2.5 million people are following Charlie Sheen on Twitter, and 14 Democratic senators were missing from the Wisconsin Senate before Republicans found a way to do their deed without a quorum.
11,984.61 -- that was the closing Dow Jones average on Thursday.
Obama's approval rating is 46 percent, the most recent national unemployment rate is 9 percent, 4.2 percent in Nebraska and 3.8 in Red Willow and Hitchcock counties.
14,228,502,000,000 and counting too fast to copy down -- that's the number of dollars in national debt, or $45,757 per citizen and $128,219 per taxpayer.
943,000,000 -- that's how much savings the Nebraska Legislature has to find to balance the budget, according to the latest forecasts.

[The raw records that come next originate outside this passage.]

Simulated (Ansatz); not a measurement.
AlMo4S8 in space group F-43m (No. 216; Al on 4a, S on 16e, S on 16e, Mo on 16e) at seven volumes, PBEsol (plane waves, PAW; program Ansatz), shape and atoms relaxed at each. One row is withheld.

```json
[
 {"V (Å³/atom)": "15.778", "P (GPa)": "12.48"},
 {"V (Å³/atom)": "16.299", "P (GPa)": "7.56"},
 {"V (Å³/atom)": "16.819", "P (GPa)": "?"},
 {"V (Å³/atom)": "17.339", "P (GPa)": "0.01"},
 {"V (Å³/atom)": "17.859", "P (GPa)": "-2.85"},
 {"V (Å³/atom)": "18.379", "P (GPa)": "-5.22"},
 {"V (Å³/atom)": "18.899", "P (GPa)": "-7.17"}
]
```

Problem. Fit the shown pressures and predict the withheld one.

Some numbers are more sobering than others, of course, but none more so than today's 8.9 -- the magnitude of the earthquake near Japan, the 200-300 fatalities already counted with many more expected, the 23-foot tsunami wave that struck the shoreline and the 21 hours the wave is expected to take to hit South America.
It's difficult to maintain an even keel when it comes to numbers, a balance between obsession and ignorance.
But as today's disaster in Japan points out, numbers have profound meaning when they represent people's lives.
Many thoughts and prayers are going out to people around the Pacific Rim.